I think this game has the most actually simulated agents ever in a game, at least given how sophisticated they are. People are moving around somewhat less in a big city mostly not because of performance, but because the time scale means the city doesn't scale as in real life so a realistic number would just gridlock every city. But if you for example compare to CS1, it had a hard limit on how many agents can be on the move, while this game has none, and here everybody is actually simulated whatever the city size. If you have ideas on how to make a "realistic" city sim game with a time scale that is not boring but also doesn't have this problem, I'm all ears.

It is fake though. If everything can run on their so called "failsafes" so much so that you cannot fail - in any way shape or form (because people have tried their best), then interaction from you is unnecessary and the simulation may as well just be fake. There's no point even defending this, it's downright silly.
That was unlike CS1. There were very few failsafes, in fact, if something failed in your city you had a complete wave of failures which could in severe cases cause a loss.
Their failsafes in CS1 was: Traffic Despawn & Bank Loans.
In CS2 everything has a fail safe.. Literally everything and it makes it not fun. It's that simple.

No, traffic despawn the minute that too much traffic is detected and unlike CS1 it's ANY vehicle that can despawn which tends to end up being public transport that then deposits a ton of people on the road causing.. more traffic.

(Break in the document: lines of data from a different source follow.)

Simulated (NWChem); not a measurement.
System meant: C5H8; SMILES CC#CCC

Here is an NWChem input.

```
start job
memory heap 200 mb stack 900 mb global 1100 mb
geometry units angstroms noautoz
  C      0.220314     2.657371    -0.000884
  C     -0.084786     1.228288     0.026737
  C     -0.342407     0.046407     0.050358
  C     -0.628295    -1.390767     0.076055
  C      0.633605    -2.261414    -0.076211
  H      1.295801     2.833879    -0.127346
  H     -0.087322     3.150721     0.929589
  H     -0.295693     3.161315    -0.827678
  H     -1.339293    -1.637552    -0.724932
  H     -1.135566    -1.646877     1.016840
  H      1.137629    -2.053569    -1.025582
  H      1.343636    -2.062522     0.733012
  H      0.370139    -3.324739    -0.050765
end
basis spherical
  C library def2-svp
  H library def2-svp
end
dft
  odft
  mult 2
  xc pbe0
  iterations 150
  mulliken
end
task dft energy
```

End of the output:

And come on, let's be honest here.. It wouldn't necessarily gridlock a city.. It's all about performance.. The game is barely functional as is, to even remotely think that Cims not being simulated isn't a matter of performance----
There's nothing realistic about this city sim. If there were, you could in fact, gridlock your city with Cims.

Fact is that this game has a hard limit of how many agents can be on the move, even though it was sold as having no limits.